/significant-pattern-mininig-with-utility

[KDD2020] Statistically Significant Pattern Mining with Ordinal Utility

Primary LanguagePythonMIT LicenseMIT

[KDD2020] Statistically Significant Pattern Mining with Ordinal Utility (SPUR)

Thien Q. Tran, Kazuto Fukuchi, Youhei Akimoto and Jun Sakuma

What is SPUR?

SPUR stands for [S]ignificant [P]attern Mining with [U]tility [R]elationship, a method that allows preference relation between patterns and aims to find out the most useful patterns under the constraint of statistical significance.

What is special about SPUR compared to other methods?

SPUR introduce a novel iterative multiple testing procedure which is able to alternately reject a hypothesis and safely ignore some other hypotheses. To be specific, after discovered a significant pattern, SPUR can safely ignore less useful patterns compared to the discovered pattern. As a result, SPUR can save the significance budget for discovering other useful patterns. Moreover, it can leverage the Tarone’s trick to deal with large amount of patterns.

Is SPUR applicable to all Statistically Significant Pattern Mining (SSPM) problem?

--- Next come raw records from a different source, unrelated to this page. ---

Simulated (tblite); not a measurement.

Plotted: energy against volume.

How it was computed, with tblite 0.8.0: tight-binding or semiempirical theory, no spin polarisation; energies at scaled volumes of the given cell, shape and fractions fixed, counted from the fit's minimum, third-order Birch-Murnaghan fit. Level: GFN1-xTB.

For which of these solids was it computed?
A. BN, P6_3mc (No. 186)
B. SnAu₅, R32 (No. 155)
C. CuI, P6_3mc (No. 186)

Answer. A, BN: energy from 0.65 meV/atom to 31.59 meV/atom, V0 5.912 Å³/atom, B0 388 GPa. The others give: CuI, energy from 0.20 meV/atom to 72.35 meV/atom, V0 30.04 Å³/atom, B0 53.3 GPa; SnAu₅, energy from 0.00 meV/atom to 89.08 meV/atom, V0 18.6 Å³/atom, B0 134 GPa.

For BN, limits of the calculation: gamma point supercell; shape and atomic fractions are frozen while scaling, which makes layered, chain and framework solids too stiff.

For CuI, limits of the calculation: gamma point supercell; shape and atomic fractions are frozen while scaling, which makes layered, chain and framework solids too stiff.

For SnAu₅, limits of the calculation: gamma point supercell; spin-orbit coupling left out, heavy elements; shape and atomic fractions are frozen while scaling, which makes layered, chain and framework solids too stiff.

No. Our testing procedure control the FWER under an assumption that the p-values obtained from the true patterns and the false patterns are independent. At the moment, we found that this assumption holds when the test to use is Fisher’s exact test, and the pattern set is designed to separate the dataset into non-overlap subsets. Please consider reading our paper for more details.

Requirements

See requirements.txt for a list of python dependencies to run our code.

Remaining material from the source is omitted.